The product complies with GB 3095-2012 Ambient Air Quality Standard, HJ 93-2013 Technical Requirements and Detection Methods for Ambient Air Particulate Matter (PM₁₀ and PM₂.₅) Samplers, HJ 653-2013 Technical Requirements and Detection Methods for Continuous Automatic Monitoring Systems of Ambient Air Particulate Matter (PM₁₀ and PM₂.₅), Q/WTH 203-2023 TH-2015 Online Analyzer for OC/EC in Atmospheric Particulate Matter.
Instrument Introduction
Carbonaceous components in atmospheric aerosols mainly include organic carbon (OC) and elemental carbon (EC), which are important constituents of atmospheric fine particles and have significant impacts on the atmospheric environment and human health. Accurate determination of OC and EC concentrations is of great importance for evaluating the radiative forcing mechanism of carbonaceous aerosols, studying source apportionment of pollutants, and atmospheric chemical reactions. The TH-2015 online analyzer for OC/EC in atmospheric fine particulate matter adopts the thermal-optical method principle, utilizing modern ARM processor technology for signal detection, control, and data processing. It integrates optics, mechanics, electronics, chemistry, and modern sensing technologies to continuously monitor the concentrations of organic carbon and elemental carbon in ambient air aerosols. It is one of the high-tech series products for component network monitoring of ambient air quality.
Instrument Principle
The TH-2015 online analyzer for OC/EC in atmospheric fine particulate matter simultaneously uses TOT and TOR methods to separate OC and EC: First, the instrument collects atmospheric samples at a flow rate of 8L/min, depositing particulate matter samples onto quartz fiber filters with high thermal stability and low background. Helium gas is introduced into the system, and the quartz filter is heated stepwise in an oxygen-free environment to volatilize OC from the sample. After the OC stage, a He/O₂ mixed gas is introduced into the carrier gas, and heating of the quartz filter continues stepwise in an oxygen-containing environment, causing EC in the sample to oxidize and escape. Organic matter released from the filter during both OC and EC stages enters the oxidation furnace tube, where it is converted to CO₂ under the catalytic oxidation of MnO₂ and then detected by the NDIR detector.

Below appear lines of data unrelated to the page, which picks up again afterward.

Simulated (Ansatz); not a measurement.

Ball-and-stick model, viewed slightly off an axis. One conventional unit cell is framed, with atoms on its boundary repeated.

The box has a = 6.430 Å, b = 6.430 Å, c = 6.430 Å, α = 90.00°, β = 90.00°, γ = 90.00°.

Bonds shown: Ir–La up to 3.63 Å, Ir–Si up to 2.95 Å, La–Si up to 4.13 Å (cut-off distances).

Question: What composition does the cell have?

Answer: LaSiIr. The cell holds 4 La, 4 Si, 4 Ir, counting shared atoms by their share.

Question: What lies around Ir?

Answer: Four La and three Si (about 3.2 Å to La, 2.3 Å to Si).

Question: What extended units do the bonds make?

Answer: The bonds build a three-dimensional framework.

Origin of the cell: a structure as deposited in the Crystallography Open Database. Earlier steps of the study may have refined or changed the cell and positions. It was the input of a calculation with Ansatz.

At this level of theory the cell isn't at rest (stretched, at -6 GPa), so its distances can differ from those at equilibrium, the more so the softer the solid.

Throughout the heating process, the laser emitter continuously emits a stable 660nm laser beam, which passes through the quartz filter and is received by the transmission and reflection laser receivers after transmission and reflection. The laser intensity received by the detectors first gradually decreases with the carbonization of OC, then begins to increase with the oxidation and escape of EC. When the transmission and reflection light intensities return to their initial values before heating, it is considered the OC/EC split point. All carbonaceous components thermally decomposed before this point are OC, and after this point are EC. After the heating program ends, a He/CH₄ mixed gas is introduced into the quantitative loop. Once the loop is filled, the mixed gas is injected into the system, converted to CO₂ in the oxidation furnace, and quantified by the NDIR detector. Since the quantitative loop volume is fixed, the methane content in the mixed gas injected into the system each time is constant. By comparing the CO₂ response integral areas corresponding to OC, EC, and He/CH₄ mixed gas, the OC and EC contents in the sample are obtained. The concentrations of OC and EC in the atmosphere can then be calculated based on sampling time and flow rate.
Instrument Features
• Automatic alarm prompts.
• Display of working status for valves and components, facilitating maintenance.
• Transmission and reflection dual detection system. The TH-2015H online analyzer for OC/EC in atmospheric fine particulate matter uses both transmission and reflection light to separate OC and EC, meeting comparison requirements between different methods.
• Flow controlled by digital mass flowmeter with high constant flow precision and accuracy.
• The instrument has parameter storage function for more than one year.
• The instrument has traceability function.
• Real-time curve display of key signals for easy analysis.
• All historical data can be exported via USB drive.
• Each actuator has independent testing function.
• Timely and convenient data acquisition. The instrument forms an automatic monitoring network with other analyzers through RS-232 and RS-485 serial communication ports. Collected data is transmitted to the sub-station via RS-232 or RS-485, and the central station remotely retrieves sub-station data through wired or wireless transmission to timely and effectively grasp the air pollution situation in a certain area, with good timeliness.
• Precise and error-free digital filtering. The analyzer adopts advanced digital filtering algorithm to optimally optimize response time and signal-to-noise ratio based on the minimum mean square estimation error criterion, thereby improving the system's signal-to-noise ratio.